Further, the techniques employed are applicable to any rasterizer, and can be easily extended for use in a multi-rasterizer environment. The hardware logic concepts presented can also accommodate utility buffer results and rasterizer results if desired. The presented invention provides a mechanism for searching an array of pixels solely within a rendering sub-system at the frame buffer level, without tying up the floating-point unit within the graphics processor subsystem. Additionally, the burden of determining whether any pixels have been rendered by a set of rasterizer commands is lifted from the floating-point unit and implemented in hardware within the rendering sub-system. The concepts presented can be expanded and generalized to any computer system. To the extent performance is enhanced, commercial advantage is attained. The concepts presented are inexpensive to implement and readily implementable with existing technology.
These and other objects, advantages and features of the present invention will be more readily understood from the following detailed description of certain preferred embodiments of the present invention, when considered in conjunction with the accompanying drawings in which:
FIG. 1 is a block diagram illustration of a graphics system structure;
FIG. 2 is a block diagram illustration of one embodiment of a rendering sub-system for the graphics system structure of FIG. 1;
FIG. 3 is a block diagram representation of one embodiment of Z modify logic (ZML) pursuant to the present invention for the rasterizers of the rendering sub-system of FIG. 2;
FIG. 4 is a block diagram representation of one embodiment of utility modify logic (UML) pursuant to the present invention for the rasterizers of the rendering sub-system of FIG. 2;
FIG. 5 is a block diagram representation of one embodiment of test render status logic pursuant to the present invention for the BLT chip of the rendering sub-system of FIG. 2; and
FIG. 6 is a flowchart of one embodiment of pipeline processing pursuant to the present invention.
Reference is now made to the drawings wherein the same reference numerals are used throughout multiple figures to designate the same or similar components.
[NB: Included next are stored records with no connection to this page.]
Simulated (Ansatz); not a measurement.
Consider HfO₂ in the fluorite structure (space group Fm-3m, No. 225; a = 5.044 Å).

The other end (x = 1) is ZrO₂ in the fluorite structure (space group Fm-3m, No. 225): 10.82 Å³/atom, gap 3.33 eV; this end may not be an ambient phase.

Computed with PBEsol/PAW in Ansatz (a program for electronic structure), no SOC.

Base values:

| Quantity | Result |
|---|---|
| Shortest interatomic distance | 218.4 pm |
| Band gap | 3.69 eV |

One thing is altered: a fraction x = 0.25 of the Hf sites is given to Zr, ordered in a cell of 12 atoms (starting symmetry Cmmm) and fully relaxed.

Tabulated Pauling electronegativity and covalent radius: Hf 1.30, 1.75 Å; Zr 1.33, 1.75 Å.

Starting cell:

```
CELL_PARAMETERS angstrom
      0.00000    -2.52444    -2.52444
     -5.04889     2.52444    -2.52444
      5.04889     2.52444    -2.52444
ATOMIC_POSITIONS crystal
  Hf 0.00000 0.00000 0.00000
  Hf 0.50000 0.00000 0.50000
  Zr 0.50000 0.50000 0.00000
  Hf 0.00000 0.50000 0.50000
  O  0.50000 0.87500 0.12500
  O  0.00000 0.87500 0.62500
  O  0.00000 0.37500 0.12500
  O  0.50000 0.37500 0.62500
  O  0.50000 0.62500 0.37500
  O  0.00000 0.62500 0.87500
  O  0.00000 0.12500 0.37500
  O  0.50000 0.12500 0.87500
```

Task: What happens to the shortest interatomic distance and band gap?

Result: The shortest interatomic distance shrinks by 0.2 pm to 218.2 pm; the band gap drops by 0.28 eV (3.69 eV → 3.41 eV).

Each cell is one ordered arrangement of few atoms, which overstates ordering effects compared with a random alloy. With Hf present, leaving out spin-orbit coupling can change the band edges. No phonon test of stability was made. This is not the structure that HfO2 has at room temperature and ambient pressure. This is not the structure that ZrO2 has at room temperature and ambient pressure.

A graphics system is shown schematically in FIG. 1. A graphics processor sub-system 10 performs transformations and generates from received geometric data a modified data stream of vertices representative of an object to be rendered. Along with the axis coordinates, a color, usually specified by red, green and blue components (RGB), is generated for each vertex required to describe an object to be rendered. Vertices are sent to a raster engine 12 within a rendering sub-system 11. The rendering sub-system may start at any X,Y,Z coordinate location and generate a sequence of adjacent pixels, typically proceeding in a vertical or horizontal direction. A display interface (or RAMDAC) 14 receives ordered pixel data in the form of digital color (RGB) data via line 20. This data is provided by a frame buffer memory 18 from the serial output ports of multiple VRAM modules and is ordered to correspond to screen pixel locations. The display interface operates to generate the analog signals RGB, on line 21, necessary to display the image on a screen device (or CRT) 16, along with the appropriate control signals. Although a CRT monitor device is shown, the graphics adapter processing techniques discussed herein work equally well in combination with any two-dimensional display device, such as a plotter, printer, or other monitor type.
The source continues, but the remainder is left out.